So, by noon, a trailer hauling 150 bales of hay came pulling into the yard. We weren't quite prepared to have hay delivered today. Neil was working on the brakes on the Suburban and the old semi-trailer that we store our hay wasn't cleared out enough to hold 150 new bales. But, we managed (I say "we" but really it was "they" as I am unable to toss hay in my current pregnant condition) to get 137 bales in the trailer and the remaining 13 went into the barn.

As long as we don't have a bitter bitter cold winter we should be all set on our hay requirements now. Can't tell you what a good feeling that is!

Sunday, November 09, 2008

Sometimes a girl just needs a moment by herself.

This past week I have been on a search for our winter's supply of hay for the animals. Our alpacas and goats get one type of hay while our cows get another. I managed to located some nice leaf fescue hay in rolled bales from a gentleman just 8 miles north of us in Virginia. We took our trailer up this afternoon and picked up five bales. He is going to hold another five bales for us since we don't have a lot of storage here for them.

While he was loading up the bales McKayla found a quiet place to be alone for a bit. She looked so small in the wheel well of that big ol' tractor but she also looked mighty comfortable too!

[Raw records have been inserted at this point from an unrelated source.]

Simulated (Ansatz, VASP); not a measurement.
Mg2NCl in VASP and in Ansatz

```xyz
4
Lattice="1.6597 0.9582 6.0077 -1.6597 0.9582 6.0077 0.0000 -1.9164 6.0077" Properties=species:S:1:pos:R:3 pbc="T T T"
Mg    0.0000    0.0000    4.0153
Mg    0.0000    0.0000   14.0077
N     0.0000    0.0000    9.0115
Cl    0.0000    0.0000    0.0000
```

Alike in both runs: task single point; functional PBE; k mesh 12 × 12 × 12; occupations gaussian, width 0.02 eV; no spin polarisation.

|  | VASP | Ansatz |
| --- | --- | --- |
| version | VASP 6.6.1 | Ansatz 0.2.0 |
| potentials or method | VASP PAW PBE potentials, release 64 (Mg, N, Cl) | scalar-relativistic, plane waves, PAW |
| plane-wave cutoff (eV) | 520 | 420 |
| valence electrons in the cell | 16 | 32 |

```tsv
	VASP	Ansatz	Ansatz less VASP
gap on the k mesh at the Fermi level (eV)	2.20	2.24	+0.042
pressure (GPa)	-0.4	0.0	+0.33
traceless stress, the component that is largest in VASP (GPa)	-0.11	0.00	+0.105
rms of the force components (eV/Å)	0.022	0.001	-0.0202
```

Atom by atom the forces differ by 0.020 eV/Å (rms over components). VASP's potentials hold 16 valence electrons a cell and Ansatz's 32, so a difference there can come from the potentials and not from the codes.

Thursday, November 06, 2008

Pictures from today...

View of the pastures from the deck.
Evan and McKayla with new goat kids (3 days old).

Alpacas Finley and Sidney grazing.

Evan and McKayla during a hike in the woods up on the old pig shelter.

Nigerian Dwarf goat: Gabby. Isn't she pretty?

McKayla relaxes on the deck with one of our new cats, Jet.

Wednesday, November 05, 2008

My stash grows...

I am so happy today! I had ordered a bunch of yarns so I could start knitting on a few Christmas gifts and make the kids some felted mittens for the winter. Well, my package stuffed full of wonderful yarns came today... yeah! Unfortunately, I can't show a picture of my new stash or tell you completely what I am making since most of it is earmarked for gifts. But, there is some fun stuff in there that I am looking forward to working up in the next weeks.

The pattern for the kids felted mittens (and matching hat for McKayla)comes from a free online pattern by Sallie Melville, auhor of "The Purl Stitch". You can find the pattern "Felted Mitts & Hat" here in PDF format.

Tuesday, November 04, 2008

New Kids Update

I was out to the barn early this morning to check on our two new goat kids. I was pleased to find them both up and nursing. It looks like Mary Jane is being a really good first time mom too. I will keep them separate from the rest of the goats for a few more days to make sure they are well bonded and gaining weight well. This picture shows them a bit later in the day but still not yet 24 hours old.

She doesn't look very happy in this picture but really McKayla was thrilled that she could finally hold the new baby goats. She would carry them around all day if I let her.

And finally, here is one miserable dog! Poor Emie, one of our two Anatolian Shepard LGDs, wants nothing more then to be closer to the babies as well. She did not leave her post all day.

Monday, November 03, 2008

Welcome the New Kids on the Block

No... not the Boy Band from the late 80's.

We arrived back home after our day in town right at dusk. I knew I needed to head straight to the barn to get chores done as I was losing light fast. I pulled the Suburban down to the barn to use the headlights for more light. What did I see as I pulled up?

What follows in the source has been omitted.